I believe that Augustine’s point was not to undo the law of God. He was no early antinomian. He knew only too well the destructive fruit that flows from pursuing the desires of the flesh. His goal instead, I believe, was to help us see that as we grow in grace, we grow in law. His aim was to show that our obedience to the law of God isn’t supposed to be either a drudgery imposed on us from above or a joyful burden that we take on, a sacrifice we happily offer up to God to show our appreciation for His work in redeeming us. Instead, he wanted to show that as we love God more, as we behold more and more of His beauty, we see and delight in the beauty of His law. It’s not that as we love God our pleasure is to do our duty, but that our pleasure is to do our pleasure, which is His law.
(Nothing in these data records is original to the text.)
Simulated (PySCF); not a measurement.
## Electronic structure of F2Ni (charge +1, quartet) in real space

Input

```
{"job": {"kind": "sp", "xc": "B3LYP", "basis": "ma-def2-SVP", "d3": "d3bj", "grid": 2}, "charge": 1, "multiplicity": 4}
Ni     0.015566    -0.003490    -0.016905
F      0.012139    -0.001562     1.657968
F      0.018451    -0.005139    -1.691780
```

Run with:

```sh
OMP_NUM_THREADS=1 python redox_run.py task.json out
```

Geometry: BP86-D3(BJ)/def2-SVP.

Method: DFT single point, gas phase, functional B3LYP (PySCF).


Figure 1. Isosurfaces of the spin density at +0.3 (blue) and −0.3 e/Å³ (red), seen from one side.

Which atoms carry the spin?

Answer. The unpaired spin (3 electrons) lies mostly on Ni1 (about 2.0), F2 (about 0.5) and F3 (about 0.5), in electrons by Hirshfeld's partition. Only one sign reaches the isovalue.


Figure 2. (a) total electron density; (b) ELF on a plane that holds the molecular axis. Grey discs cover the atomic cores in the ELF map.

Sounds wonderful doesn’t it? But there’s still the same problem—we don’t fully love God. We are pleased to do that which is anti-nomos, against His law. Last month I argued that we are all legalists, that we all, somewhere in the darkest corners of our hearts, cling to the notion that what we do pleases God. But it is also true that we are all antinomians. We all want to escape from the law of God. To do this we slice and dice our Bibles, trying to keep the law from us. We suggest that God Himself doesn’t care whether we keep His law. We show, once more, that we do not fully love God.

There is only one who loves God. He alone did as He pleased. And it pleased the Father to bruise Him for our iniquities—because He loves us. He has overcome our antinomianism such that we can and do, dressed in the righteousness of Christ, stand before Him, coram Deo. A day is coming when we will do as we please, and please Him. A day is coming when we will love Him, and His law.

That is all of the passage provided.